Fannie Mae (US OTC: FNMA) Books Profits For The First Time Since The Dawn Of Man!
Government-backed mortgage finance firm Fannie Mae managed to turn a profit in the first quarter, one that was large enough to cover the dividends it must pay to the government in return for being kept afloat with taxpayer dollars.
Fannie, along with sister firm Freddie Mac, was put into conservatorship by the federal government at the height of the financial crisis in 2008, and has been steadily infused with cash since. The first quarter represents a milestone of sorts though, with the mortgage firm recording net income of $2.7 billion. That marks a sharp turnaround from a $2.4 billion loss last quarter and a $6.5 billion loss in the first quarter of 2011.
Most importantly, comprehensive net income of $3.1 billion means Fannie can cover its first-quarter dividend of $2.8 billion, and for the first time in recent memory the firm did not request an additional draw from the Treasury. After the fourth quarter, Fannie requested another $4.6 billion to fill its net worth deficit. Freddie Mac actually recorded positive net income in the fourth quarter, but still needed $146 million to erase its year-end deficit.
Fannie’s total loss reserves declined to $74.6 billion as of March 31, from $76.9 billion at the end of 2011. Those reserves are largely earmarked to cover the legacy book of business made of up bubble-era mortgages that drove Fannie and Freddie into their weakened state.

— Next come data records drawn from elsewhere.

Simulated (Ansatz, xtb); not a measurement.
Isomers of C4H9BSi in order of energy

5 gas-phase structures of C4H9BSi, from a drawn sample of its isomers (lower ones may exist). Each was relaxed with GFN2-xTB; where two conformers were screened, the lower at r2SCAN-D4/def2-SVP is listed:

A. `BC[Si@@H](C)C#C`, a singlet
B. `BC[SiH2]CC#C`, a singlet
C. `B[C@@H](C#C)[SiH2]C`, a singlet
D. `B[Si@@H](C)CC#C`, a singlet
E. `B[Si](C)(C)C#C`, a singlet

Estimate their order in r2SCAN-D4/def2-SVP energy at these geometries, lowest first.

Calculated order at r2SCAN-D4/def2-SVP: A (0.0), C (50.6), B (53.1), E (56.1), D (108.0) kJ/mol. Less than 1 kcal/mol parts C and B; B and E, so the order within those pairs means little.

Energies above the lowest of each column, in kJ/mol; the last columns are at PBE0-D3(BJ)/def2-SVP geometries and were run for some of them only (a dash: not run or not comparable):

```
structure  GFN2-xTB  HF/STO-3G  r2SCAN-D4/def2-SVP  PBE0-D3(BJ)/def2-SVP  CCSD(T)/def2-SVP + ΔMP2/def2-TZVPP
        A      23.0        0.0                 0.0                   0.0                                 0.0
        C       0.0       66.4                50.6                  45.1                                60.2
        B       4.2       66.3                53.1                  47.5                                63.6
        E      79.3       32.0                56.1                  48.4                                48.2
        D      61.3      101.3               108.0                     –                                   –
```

Despite their condition, the two government-sponsored enterprises have been the last bastion of hope for the mortgage market in recent years. “In tandem, we continue to be the primary source of funding in the mortgage market and our new book of business is growing, profitable, and built on strong lending standards,” said departing CEO Michael Williams.
Shares of Fannie and Freddie, once coveted for their seemingly-bulletproof dividends and the implied government guarantee standing behind the firms, now change hands over-the-counter for about a quarter apiece.
Other plays on the mortgage market are far more interesting though, including mortgage REITs like Annaly Capital Management and American Capital Agency Corp. Like more traditional real estate investment trusts, the mREITs receive favorable tax treatment in return for paying out the vast majority of their income to shareholders, but they generate that income by investing in mortgage-backed securities.
Barclays Capital analyst Mark DeVries noted in a recent interview that the mREITs, which offer rich dividend yields currently in the mid-teens, can remain attractive as long as their funding costs are low, a condition that seems likely to remain in place for some time given the Federal Reserve’s ongoing zero interest-rate policy.